Wireless Security Cameras are a combination of three components: A camera, a transmitter to send the signal, and a receiver to receive the signal. A Wireless Camera transmits video from a built-in transmitter to a receiver, which is in turn plugged into either a monitor or other recording device.

Wireless Cameras come in all shapes and sizes; some look like traditional Security Cameras, while others are inconspicuous, Spy Cameras that resemble just about anything. The possibilities are as endless. Wireless Spy Cameras are true masters of disguise, like a chameleon, they observe everything while blending effortlessly with their surroundings.

Can I make a Regular Camera Wireless?
A separate transmitter and receiver can be added to any camera to make it wireless. By choosing your camera, transmitter, and receiver separately, you can design a system that fits your exact needs.

How far can Wireless Cameras Transmit?
Wireless Cameras come all shapes and sizes and are capable of transmitting to different distances. The transmission range of a Wireless Camera is usually rated by using the Line-of-Sight (LOS) measurements.

What is Line-of-Sight (LOS) Range?
Line-of-Sight (LOS) Range refers to the ideal broadcast range of wireless audio/video link (transmitter and receiver) systems. Line-of-sight means the range when there is a visible pathway between the transmitter antenna and the receiver antenna.

Just like home cordless telephones, TV reception, and cellular phones, these cameras can be temperamental and will not operate properly if they are placed too close to another electronic device, such as a cordless phone, television, or microwave.

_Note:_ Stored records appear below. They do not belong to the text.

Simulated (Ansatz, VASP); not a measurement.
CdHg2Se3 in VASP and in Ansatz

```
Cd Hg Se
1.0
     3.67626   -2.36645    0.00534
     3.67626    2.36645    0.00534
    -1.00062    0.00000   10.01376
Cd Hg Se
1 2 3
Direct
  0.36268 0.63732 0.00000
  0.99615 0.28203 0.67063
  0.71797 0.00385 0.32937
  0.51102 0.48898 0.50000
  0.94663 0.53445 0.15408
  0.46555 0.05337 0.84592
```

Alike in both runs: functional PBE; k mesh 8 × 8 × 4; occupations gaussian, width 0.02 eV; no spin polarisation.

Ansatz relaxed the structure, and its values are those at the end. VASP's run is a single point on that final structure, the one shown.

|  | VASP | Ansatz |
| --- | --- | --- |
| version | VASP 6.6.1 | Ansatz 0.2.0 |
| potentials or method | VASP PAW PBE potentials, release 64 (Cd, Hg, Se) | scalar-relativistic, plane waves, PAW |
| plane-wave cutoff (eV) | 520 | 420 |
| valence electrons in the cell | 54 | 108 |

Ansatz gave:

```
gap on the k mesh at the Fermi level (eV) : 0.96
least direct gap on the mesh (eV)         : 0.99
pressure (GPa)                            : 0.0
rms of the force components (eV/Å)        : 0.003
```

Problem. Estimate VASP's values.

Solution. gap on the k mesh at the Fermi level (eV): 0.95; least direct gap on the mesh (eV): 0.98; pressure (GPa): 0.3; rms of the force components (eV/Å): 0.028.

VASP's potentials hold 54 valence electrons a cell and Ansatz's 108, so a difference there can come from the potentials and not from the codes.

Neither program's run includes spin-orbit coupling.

What is the difference between various frequencies?
Most cameras operate on a 2.4 GHz frequency, as do cordless phones. There are three other frequencies: 2.4 GHz, 1.2 GHz, 900 MHz, 5.8 GHz, each with their own specifications.

2.4 GHz
A 2.4 GHz Wireless Camera comes with multiple channels. No tuning is required. Overall video quality is better. Range varies from 200-700 feet.
1.2 GHz
High resolution video transmission and outdoor medium range potential makes 1.2 GHz a good choice for multiple system applications, especially when going through ceilings, floors and most walls.

900 MHz
This is an amateur band. 4 channels are available in the 900 band. Range varies from 200-700 feet or more depending on environmental conditions. Its receivers have a tuning knob that you must adjust to attain a clear, sharp picture.

5.8 GHz
5.8 GHz is the latest and greatest in CCTV Wireless Security Equipment. You can record and view up to 4 channels of video with a range of up to 300 ft. with direct line-of-sight.

When using this frequency, you are not sharing a radio frequency that is considered to be part of the public band, eliminating interference from other devices. It can also send a strong signal up to 2,000 feet.

Will other electronic devices interfere with Wireless Cameras?
The signal generated by a 2.4GHz Wireless Camera may be disrupted by the 2.4GHz cordless phone or other 2.4 GHz devices. Your microwave oven might also generate a conflicting signal since your wireless cameras and the microwave operate on the same frequency. This will not damage your camera.

What is the difference between a Wireless Camera and a Wireless Network Camera?
An ordinary Wireless Camera transmits its A/V data via RCA or COAX cable to a monitor or a recording device (either a VCR or DVR).

A Wireless Network Camera (aka "Wireless IP Cameras" or "Ethernet Cameras") transmits its signal via standard computer networking cable. It has software built-in on its chip that allows anyone on the network to view the A/V data, just like a computer on a network. There is no special software needed to view the camera. You can view the images in a web browser by pulling up the IP Address assigned to the camera.